February 2, 2009|
From: Laura Harris, Director of Media Relations
Former ULM student/artist “draws” on resources
Jenny Sharp, owner of Gypsy Salon in Sterlington, found an outlet for her artistic talent in the most unusual place – a hair salon. The former University of Louisiana at Monroe student “always wanted to be an artist."
Sharp returned to the ULM campus recently – only this time it wasn’t just a passion for art, but an interest in business, that drew her back.
“My mother-in-law, who owns the Playhowse Learning Center in Sterlington, recommended I visit the Louisiana Small Business Development Center at ULM, since LSBDC helped her start her childcare center,” said Sharp.
Sharp had come to realize that hair design might be a financially feasible outlet for her artistic abilities, so she enrolled in the Aveda Institute, an 18-month hair design program run by the renowned hair care company. She envisioned starting her own hair salon, which would appeal to an eclectic crowd who favored edgy hair designs in a funky art gallery environment.
With LSBDC consultant Marcelo Moncayo by her side, Sharp developed a business plan and a loan package, which helped her to secure a $50,000 commercial bank loan to cover the cost of equipment and working capital. Moncayo also provided Sharp with marketing research.

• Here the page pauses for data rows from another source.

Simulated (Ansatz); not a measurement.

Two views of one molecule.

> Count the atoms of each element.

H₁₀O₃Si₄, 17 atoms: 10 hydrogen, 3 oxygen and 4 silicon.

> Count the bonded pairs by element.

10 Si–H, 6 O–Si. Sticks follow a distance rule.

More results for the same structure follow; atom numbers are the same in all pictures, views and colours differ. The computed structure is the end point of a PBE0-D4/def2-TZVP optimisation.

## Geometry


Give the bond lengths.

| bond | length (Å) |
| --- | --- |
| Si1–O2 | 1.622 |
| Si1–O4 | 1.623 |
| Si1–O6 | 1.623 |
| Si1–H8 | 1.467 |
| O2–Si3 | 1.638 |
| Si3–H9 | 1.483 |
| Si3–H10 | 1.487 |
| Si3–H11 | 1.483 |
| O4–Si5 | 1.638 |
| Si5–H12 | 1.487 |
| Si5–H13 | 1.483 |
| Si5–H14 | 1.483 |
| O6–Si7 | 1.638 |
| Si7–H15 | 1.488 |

Sharp opened Gypsy Salon last year in the Sterlington area. The salon attracts an interesting mix of hip high school kids and soccer moms. Customers tout Sharp’s artistic eye and the fun and energizing environment.
The salon combines cutting-edge hair design with a bohemian/tattoo parlor/art gallery ambience. Sharp’s avant-garde sensibilities are displayed on every wall and table, which are decorated with artwork from amateur artists throughout the area.
“I wanted my hair salon to reflect my love of art and to provide a place for amateur artists to show their works,” said Sharp. “There really isn’t a means for amateur artists to display and sell their work in Northeast Louisiana.”
Moncayo’s belief in the business concept of combining Sharp’s twin passions for art and hair gave Sharp the extra confidence she needed to proceed with her plan.
“He really knew what he was doing, from making sure my business plan would work to helping me with a loan package. I’m so glad I went to LSBDC at ULM for assistance,” said Sharp.
Perhaps the greatest reason for Sharp’s success is that it is much more than a place to run a business. “Gypsy is my sanctuary. It’s where I do hair and paint. I can’t thank the LSBDC enough for helping me combine all my passions to create a livelihood for my family,” said Sharp.
According to an independent ASBDC Economic Impact Study, LSBDC clients experience a 25 percent greater sales increase and an 11 percent greater employment rate as compared to the average Louisiana business. LSBDC at ULM offers confidential business consulting at no cost to small business owners to help them start, grow, and expand their businesses. The center also provides low-cost entrepreneurial training.